I have a script that accumulates (counts) bytes contained in two files. Bytes are C-like unsigned char integer values between 0 and 255.
The goal of this accumulator script is to count the joint counts or frequencies of bytes in those two files. Possibly to extend this out to multiple files/dimensions.
The two files are the same size, but they are very large, on the order of 6 TB or so.
I am using numpy.uint64 values, as I am getting overflow problems using Python's int type.

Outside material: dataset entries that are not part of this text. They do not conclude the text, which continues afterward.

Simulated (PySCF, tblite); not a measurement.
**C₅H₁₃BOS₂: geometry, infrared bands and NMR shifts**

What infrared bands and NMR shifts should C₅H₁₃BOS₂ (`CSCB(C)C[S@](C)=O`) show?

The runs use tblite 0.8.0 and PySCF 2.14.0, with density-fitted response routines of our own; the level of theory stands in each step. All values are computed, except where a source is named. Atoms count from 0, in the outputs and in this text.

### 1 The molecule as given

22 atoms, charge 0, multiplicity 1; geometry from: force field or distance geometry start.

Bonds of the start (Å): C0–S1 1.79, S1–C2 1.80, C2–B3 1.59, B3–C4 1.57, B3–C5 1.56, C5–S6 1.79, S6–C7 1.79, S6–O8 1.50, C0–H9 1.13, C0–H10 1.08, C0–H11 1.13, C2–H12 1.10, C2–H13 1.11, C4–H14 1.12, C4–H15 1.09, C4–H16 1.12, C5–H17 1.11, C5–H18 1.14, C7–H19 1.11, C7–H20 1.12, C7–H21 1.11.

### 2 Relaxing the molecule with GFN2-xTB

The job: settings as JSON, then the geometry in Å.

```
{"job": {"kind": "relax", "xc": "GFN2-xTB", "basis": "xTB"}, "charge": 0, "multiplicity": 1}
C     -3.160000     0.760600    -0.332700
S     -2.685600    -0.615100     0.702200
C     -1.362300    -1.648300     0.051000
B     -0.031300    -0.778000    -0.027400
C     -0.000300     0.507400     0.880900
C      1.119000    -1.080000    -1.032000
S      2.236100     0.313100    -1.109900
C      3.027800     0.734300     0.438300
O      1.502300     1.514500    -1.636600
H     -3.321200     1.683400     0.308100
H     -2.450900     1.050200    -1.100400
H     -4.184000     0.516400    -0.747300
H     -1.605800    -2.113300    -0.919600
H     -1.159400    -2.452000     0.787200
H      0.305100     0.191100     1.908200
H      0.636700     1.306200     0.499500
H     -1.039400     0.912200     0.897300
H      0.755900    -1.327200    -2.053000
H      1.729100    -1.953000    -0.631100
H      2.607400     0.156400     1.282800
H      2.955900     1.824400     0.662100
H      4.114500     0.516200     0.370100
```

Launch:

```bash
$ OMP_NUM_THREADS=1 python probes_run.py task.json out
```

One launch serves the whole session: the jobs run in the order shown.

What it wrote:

I have a 1D accumulator array that is 255**2 in length, in order to store joint counts.
I calculate the offset from a row-by-column -to- array offset calculation, so as to increment the joint frequency at the right index. I walk through both files in chunks of bytes (n_bytes), unpack them, and increment the frequency counter.
Here's a rough sketch of the code:
import numpy
import ctypes
import struct
buckets_per_signal_type = 2**(ctypes.c_ubyte(1).value * 8)
total_buckets = buckets_per_signal_type**2
buckets = numpy.zeros((total_buckets,), dtype=numpy.uint64)
# open file handles to two files (omitted for brevity...)
# buffer size that is known ahead of time to be a divisible
# unit of the original files
# (for example, here, reading in 2.4e6 bytes per loop iteration)
n_bytes = 2400000
total_bytes = 0L
# format used to unpack bytes
struct_format = "=%dB" % (n_bytes)
while True:
# read in n_bytes chunk from each file
first_file_bytes = first_file_handle.read(n_bytes)
second_file_bytes = second_file_handle.read(n_bytes)
# break if both file handles have nothing left to read
if len(first_file_bytes) == 0 and len(second_file_bytes) == 0:
break
# unpack actual bytes
first_bytes_unpacked = struct.unpack(struct_format, first_file_bytes)
second_bytes_unpacked = struct.unpack(struct_format, second_file_bytes)
for index in range(0, n_bytes):
first_byte = first_bytes_unpacked[index]
second_byte = second_bytes_unpacked[index]
offset = first_byte * buckets_per_signal_type + second_byte
buckets[offset] += 1
total_bytes += n_bytes
# repeat until both file handles are both EOF
# print out joint frequency (omitted)
Compared with the version where I used int, this is incredibly slow, on an order of magnitude slower. The original job completed (incorrectly, due to overflow) in about 8 hours, and this numpy-based version had to be quit early as it will appear to take about 12-14 days to finish.
Either numpy is incredibly slow at this basic task, or I'm not doing an accumulator with numpy in a way that is Python-like. I suspect the latter, which is why I'm asking SO for help.
I read about numpy.add.at, but the unpacked byte arrays I would add to the buckets array do not have offset values that translate naturally to the "shape" of the buckets array.
Is there a way to store and increment an array of (long) integers, that does not overflow, and which is reasonably performant?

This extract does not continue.